Within the myriad of thoughts, he brings up a question of the role of infrastructure in a city. He notes that:

the instruments of planning are not what the city is for. We don’t make cities in order to make infrastructure. We make infrastructure in order to support cities; it’s a secondary, supporting activity. Cities are about exchange—of commerce and culture, principally.

This is a strange idea to engineers (and even architects) of all sorts. Are we designing and constructing grandiose structures, or are we building structures of wonder that fit in the environment? If we designed a dam to be not an instrument of itself, but a representation of the needs of its users, what shape would it take? Well, it would likely still hold back a lot of water and perhaps produce hydroelectricity, but it would probably also facilitate ecological processes such as fish passage. Such ecological goals are only being retrofitted in the past decades or, in the case of many large Western U.S. dams, not at all.

For cities, it makes sense that infrastructure should respond to the desires of the citizenry while also pushing the boundaries for new social goals. Individual and organizational decision-making is supremely shaped by the infrastructure that surrounds us, which usually lasts far beyond its projected lifetime. So we must not approach infrastructure design to believe that it can quickly morph to align with new social visions. Instead, it needs to reflect intelligent assessments of our long-term social goals for cities and societies to the best of our ability. Granted, no one has a crystal ball. But, broad goals can usually be outlined at a geographic scale equivalent to provinces, states, and large municipalities.

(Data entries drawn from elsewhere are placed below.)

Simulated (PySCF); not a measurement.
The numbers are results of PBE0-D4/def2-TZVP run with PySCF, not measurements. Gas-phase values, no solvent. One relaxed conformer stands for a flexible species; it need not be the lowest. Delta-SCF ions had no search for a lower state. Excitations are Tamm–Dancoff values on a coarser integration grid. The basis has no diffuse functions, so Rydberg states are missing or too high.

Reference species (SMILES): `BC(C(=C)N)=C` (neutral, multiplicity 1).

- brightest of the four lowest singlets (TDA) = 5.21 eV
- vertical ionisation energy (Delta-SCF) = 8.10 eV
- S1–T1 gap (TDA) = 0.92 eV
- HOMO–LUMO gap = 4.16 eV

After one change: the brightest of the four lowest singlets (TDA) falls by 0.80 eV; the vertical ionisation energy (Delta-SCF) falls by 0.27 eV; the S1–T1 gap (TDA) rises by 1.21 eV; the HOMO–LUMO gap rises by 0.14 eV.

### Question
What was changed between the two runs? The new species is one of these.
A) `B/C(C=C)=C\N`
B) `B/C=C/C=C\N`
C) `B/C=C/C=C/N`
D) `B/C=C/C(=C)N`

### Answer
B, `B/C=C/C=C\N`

Investments in infrastructure are not the ultimate goal. Even more, in regions of the world where infrastructure investment is growing increasingly difficult (think U.S.), the symbiotic loop between individual decisions and existing infrastructure can be used as a tool for planning. How can we entice urban residents to make decisions that improve infrastructure, such as planting gardens, supporting green roofs, or funding smart transit. Likewise, how do we incorporate the influence of existing infrastructure on individual decisions? Can we understand how transit patterns will affect the impact of urban resident behavior not only on economics, but more importantly on urban livability and sustainability? At heart, it is simply understanding what motivates urban resident to undertake the choices that they do. These are the true questions for visions of future cities.